Rabbi Guttentag Presents… The Smallest Book of the Torah and the Command to Build the Jewish Population

When the ark would journey Moses said, “Arise Hashem, and let your enemies be scattered, let those who hate You, flee from before You”. And when it rested he would say, “Reside tranquilly, o Hashem, among the myriad thousands of Israel”. (Bamidbor 11:35-36)

The verses “vayehi bineso’a ho’oron” and “u’venucho yomar” are familiar to us from the Siddur. We open the ark to their familiar tunes. In the Chumash and the Torah itself, these two verses appear surrounded with inverted letter nuns. This unique manner of highlighting the verses, brackets them off, signifying that they constitute a separate book of the Torah (Talmud Bavli Shabbos 116a).

The Torah is, by definition, a book of mitzvos. What practical instruction do these two verses contain, to warrant their consideration as a book of the Torah in their own right?

A clue lies in the words “rivevos” (which means literally 2×10,000 = 20,000) and “alfey” (which means literally 2×1,000 = 2,000). From the verse “Reside tranquilly, o Hashem, among the rivevos alfey of Israel”, the Gemoro (Yevamos 64) derives that the Divine Presence only comes to the rest on the people of Israel if a minimum population level of 22,000 (20,000 + 2,000) children of Israel, is maintained.

Kli Yokor maintains, therefore, that these words contain an allusion to the need for the people of Israel to maintain a minimum threshold level of Jewish population. The first mitzvah of the Torah is to be fruitful and multiply (“Peru U’Revu”). Our two verses, enclosed by the inverted letter nun’s, allude to this most important command, and that is why such a small paragraph could be termed a ‘whole book of the Torah’ by itself.

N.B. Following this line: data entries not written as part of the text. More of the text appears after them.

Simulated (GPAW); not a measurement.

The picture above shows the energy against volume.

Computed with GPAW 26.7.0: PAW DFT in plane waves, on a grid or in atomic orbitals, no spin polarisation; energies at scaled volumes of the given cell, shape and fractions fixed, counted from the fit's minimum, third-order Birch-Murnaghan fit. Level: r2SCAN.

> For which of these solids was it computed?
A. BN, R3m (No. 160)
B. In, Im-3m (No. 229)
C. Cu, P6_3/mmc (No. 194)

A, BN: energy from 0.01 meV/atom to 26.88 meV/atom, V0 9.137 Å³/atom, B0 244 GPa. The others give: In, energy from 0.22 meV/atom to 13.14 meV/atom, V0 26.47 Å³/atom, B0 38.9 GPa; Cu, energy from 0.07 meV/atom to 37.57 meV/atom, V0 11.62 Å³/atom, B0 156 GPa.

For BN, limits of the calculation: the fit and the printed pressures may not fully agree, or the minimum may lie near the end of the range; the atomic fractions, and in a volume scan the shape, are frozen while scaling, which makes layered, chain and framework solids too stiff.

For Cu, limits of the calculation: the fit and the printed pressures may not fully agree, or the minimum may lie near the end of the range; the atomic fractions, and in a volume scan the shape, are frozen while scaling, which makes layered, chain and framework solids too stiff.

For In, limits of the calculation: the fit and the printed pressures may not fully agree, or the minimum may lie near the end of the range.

Six decades after one third of our people perished in Hitler’s Holocaust, and at a time when millions more are being lost through assimilation and intermarriage, great leaders of our people have taught an important lesson in this regard, often leading by personal example. Their message is that there is a particular urgent application of the first mitzvah in Torah in our generation – the responsibility to build up the numbers of the Bney Yisrael, by marriage and raising a family.